Tips for Installing Jethro

So you've already downloaded Jethro, now you're ready to install it and start accelerating your database performance.
Follow these below tips to get you started on the right foot. You can always
contact us with any problems or questions along the way.

Top Tips for Optimizing Jethro Performance

Optimal Queries – Use as Many Filters as Possible
Jethro process queries by first evaluating the WHERE clause and determining the rows needed for the query. It then fetched column data only for those rows. The narrower the query, the faster it performs

Optimal Data Types
Use numeric formats (INT/BIGINT, FLOAT/DOUBLE) whenever possible – any string column that holds only numeric values should be converted. This is especially true for high cardinality columns.
Use TIMESTAMP for Date/Time columns. Jethro creates multiple date-related indexes for such columns to improve performance of date-range queries.

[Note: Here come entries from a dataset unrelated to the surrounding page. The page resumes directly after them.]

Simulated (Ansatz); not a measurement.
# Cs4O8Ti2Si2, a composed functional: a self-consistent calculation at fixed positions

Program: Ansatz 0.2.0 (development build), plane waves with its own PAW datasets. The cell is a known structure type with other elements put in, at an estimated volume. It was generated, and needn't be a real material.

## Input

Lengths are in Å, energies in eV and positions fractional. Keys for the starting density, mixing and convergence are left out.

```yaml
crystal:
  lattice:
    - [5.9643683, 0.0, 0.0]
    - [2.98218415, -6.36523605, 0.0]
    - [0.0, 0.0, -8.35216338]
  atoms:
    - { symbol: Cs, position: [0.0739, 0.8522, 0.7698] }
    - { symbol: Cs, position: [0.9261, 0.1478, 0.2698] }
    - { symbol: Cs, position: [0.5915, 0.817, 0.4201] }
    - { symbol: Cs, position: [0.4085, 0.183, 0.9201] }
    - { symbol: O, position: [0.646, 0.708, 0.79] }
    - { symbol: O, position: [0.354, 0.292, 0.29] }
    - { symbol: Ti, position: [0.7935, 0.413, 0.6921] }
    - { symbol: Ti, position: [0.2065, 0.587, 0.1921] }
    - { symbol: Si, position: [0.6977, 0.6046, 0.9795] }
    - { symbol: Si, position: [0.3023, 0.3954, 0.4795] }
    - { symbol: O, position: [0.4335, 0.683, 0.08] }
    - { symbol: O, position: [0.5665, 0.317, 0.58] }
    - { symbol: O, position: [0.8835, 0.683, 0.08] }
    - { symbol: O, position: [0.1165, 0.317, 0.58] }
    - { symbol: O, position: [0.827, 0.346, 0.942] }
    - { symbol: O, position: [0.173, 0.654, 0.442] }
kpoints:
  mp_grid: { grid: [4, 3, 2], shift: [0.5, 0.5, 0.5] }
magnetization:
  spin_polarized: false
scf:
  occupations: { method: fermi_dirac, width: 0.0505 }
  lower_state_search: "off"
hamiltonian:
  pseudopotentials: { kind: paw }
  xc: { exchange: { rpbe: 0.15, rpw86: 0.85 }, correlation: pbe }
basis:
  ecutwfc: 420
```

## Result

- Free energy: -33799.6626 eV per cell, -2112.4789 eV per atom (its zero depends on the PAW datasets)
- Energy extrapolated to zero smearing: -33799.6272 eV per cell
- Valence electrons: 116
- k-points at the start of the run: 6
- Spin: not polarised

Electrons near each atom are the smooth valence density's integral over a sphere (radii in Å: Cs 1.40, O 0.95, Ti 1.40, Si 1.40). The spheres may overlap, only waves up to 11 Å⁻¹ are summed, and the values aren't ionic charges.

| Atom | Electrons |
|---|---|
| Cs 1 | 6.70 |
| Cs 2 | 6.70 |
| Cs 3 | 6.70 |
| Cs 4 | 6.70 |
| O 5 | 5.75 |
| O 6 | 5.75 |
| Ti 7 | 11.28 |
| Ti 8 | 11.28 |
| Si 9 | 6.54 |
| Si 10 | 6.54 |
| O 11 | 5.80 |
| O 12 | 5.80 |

Partitions for Large FACT Tables
A TIMESTAMP column is typically best choice for partitions as it simplifies maintenance tasks like purging old data. 
Jethro recommends a total of 5-25 partitions although it comfortably supports hundreds of partitions.
J
ethro partition key can use range values. For example: PARTITION BY RANGE(ts_col) EVERY (INTERVAL '7' DAY)

Cache Space
Jethro uses server-side caching for metadata and frequently used file fragments. The greater the space the more data it will be able to store. Note that the benefit of the cache will be realized over time as filling up the cache can take some time. Cache space can be defined when an instance is created or updated later on by editing the local-conf.ini file. 
Jethro automatically enables query-result cache. The query-result cache is stored in HDFS and does not require local disk space.

Consolidate Tables When Possible 
While Jethro optimizes JOINs and automatically performs Star-Transformation, it is better to avoid them when not required. 
Jethro's columnar format and effective compression minimize the storage impact of such denormalization.

Hardware considerations: more is better!
More CPU and RAM Improves query speed as Jethro takes advantage of multi-threading. It also improves concurrency as more user/queries can be served in parallel.
10Gb network connectivity to cluster will speed up HDFS access. Local drives for caching – SSD is preferable. Trial servers can start with as little as 64GB and 8 cores.

Use a Cluster of Jethro Servers 
Multiple servers linearly increase Jethro's capacity for concurrent users and queries. 
When performing frequent incremental loads, it is recommended to run the JethroLoader on a different server.

Data sorting can improve performance 
If a large number of queries filter by a specific column (that is not already a partition column) it could be beneficial to pre-sort the input data by such column before it's loaded into Jethro.

Join Indexes
When attributes of large dimensions are often used as a filter it is recommended to define them as a JOIN INDEX on the fact table. There is no limit to the number of JOIN INDEXES that can be defined.

Jethro without Hadoop
Jethro is capable of using other storage systems besides Hadoop's HDFS. These include a local filesystem, cloud storage (eg S3) or network storage (SAN/NAS).
When the dataset used with Jethro can fit in a local filesystem it is often the best solution as it avoids Hadoop overhead.

Load "Overwrite" for table update with no downtime
When a dimension changes and need to be reloaded you can use Jethro's Load Overwrite feature. It loads the updated table and only when the process is completed the tables are swapped.

Use ALTER TABLE to add columns on the fly
Jethro, being a column oriented design, can dynamically add (or drop) columns without having to reload the table. The value NULL will be used for the new column over existing rows

Use Jethro's SHOW SQL command to learn about Jethro internals:

SHOW [SESSION | GLOBAL] PARAM parameter | ALL (show parameter values) 
SHOW TABLES [EXTENDED | MAINT] (show all tables, size stats, fragmanation) 
SHOW TABLE PARTITIONS table_name (show table's partition stats) 
SHOW TABLE COLUMNS [FULL] table_name (show column stats) 
SHOW VIEWS [EXTENDED] (show views) 
SHOW LOCAL CACHE (show local file cache usage) 
SHOW ADAPTIVE CACHE (show query result cache) 
SHOW ACTIVE QUERIES (show currently running and queued queries) 
SHOW SCHEMAS (show defined schemas) 
SHOW JOIN INDEXES (show all defined JOIN indexes)